He used to say when he was little, when he was with his other hockey buddies, one of these days we're going to win the Stanley Cup. Now look at him. He's living a dream. —Linda Lewis
COTTONWOOD HEIGHTS — For Randy Lewis, the Realtors' magic formula held true when he bought the house at 7515 S. 2700 East.
Location, Location, Location.
It was right across the street from an ice rink.
Ice rinks are rare in Utah now. In 1985 they were even rarer. As a kid, Randy had grown up skating and playing hockey at Hygeia in Sugar House, but that was gone. The public rink at the Cottonwood Heights Recreation Center was one of the few in the entire Salt Lake Valley.
For Randy, it was nirvana. From his new home he walked across the street to play hockey in men's leagues, he taught his stepson, Mike, how to skate, and when Randy and his wife, Linda, had a son together in 1987, Randy soon took Trevor across the street too.
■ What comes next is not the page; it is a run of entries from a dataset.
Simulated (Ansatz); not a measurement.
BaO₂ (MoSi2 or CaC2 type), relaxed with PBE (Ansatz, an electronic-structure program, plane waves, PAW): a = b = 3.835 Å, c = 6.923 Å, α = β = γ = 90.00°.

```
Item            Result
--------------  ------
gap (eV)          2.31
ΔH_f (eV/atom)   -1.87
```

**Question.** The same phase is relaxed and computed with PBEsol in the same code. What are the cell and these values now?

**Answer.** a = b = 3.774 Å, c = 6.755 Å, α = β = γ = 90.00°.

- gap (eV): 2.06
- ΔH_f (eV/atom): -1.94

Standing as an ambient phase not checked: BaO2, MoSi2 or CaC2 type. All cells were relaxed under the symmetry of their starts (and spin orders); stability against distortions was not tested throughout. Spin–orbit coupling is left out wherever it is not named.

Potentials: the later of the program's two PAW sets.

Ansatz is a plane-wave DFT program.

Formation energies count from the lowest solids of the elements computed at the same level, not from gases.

Trevor didn't know how to say much of anything at first. He was 2. He sure couldn't pronounce "Stanley Cup."
And now he's playing in it.
Of all the improbable, impossible, no-way-that-should-have-happened sports stories you're going to hear this year — and the Olympics are coming up, so brace yourself — none figure to be any more improbable than Trevor Lewis, born and raised in Cottonwood Heights, Utah, playing for the Los Angeles Kings in the 2012 National Hockey League Stanley Cup finals.
The Kings lead the New Jersey Devils two games to none in their best-of-seven series, with game three coming up tonight in Los Angeles. The Kings are attempting to become the first No. 8 seed to win the Stanley Cup, and with home-ice advantage, a 2-0 lead — and a beat-the-odds-kid from Utah in the lineup — they just might pull it off.
The story, as hockey stories do, starts in Canada. In 1964, Paul and Barbara Lewis, lured by business opportunities and a change of scenery, loaded up their three young kids, Randy, Melanee and Lindsey, and moved 718 miles south from Calgary, Alberta, to the Salt Lake Valley.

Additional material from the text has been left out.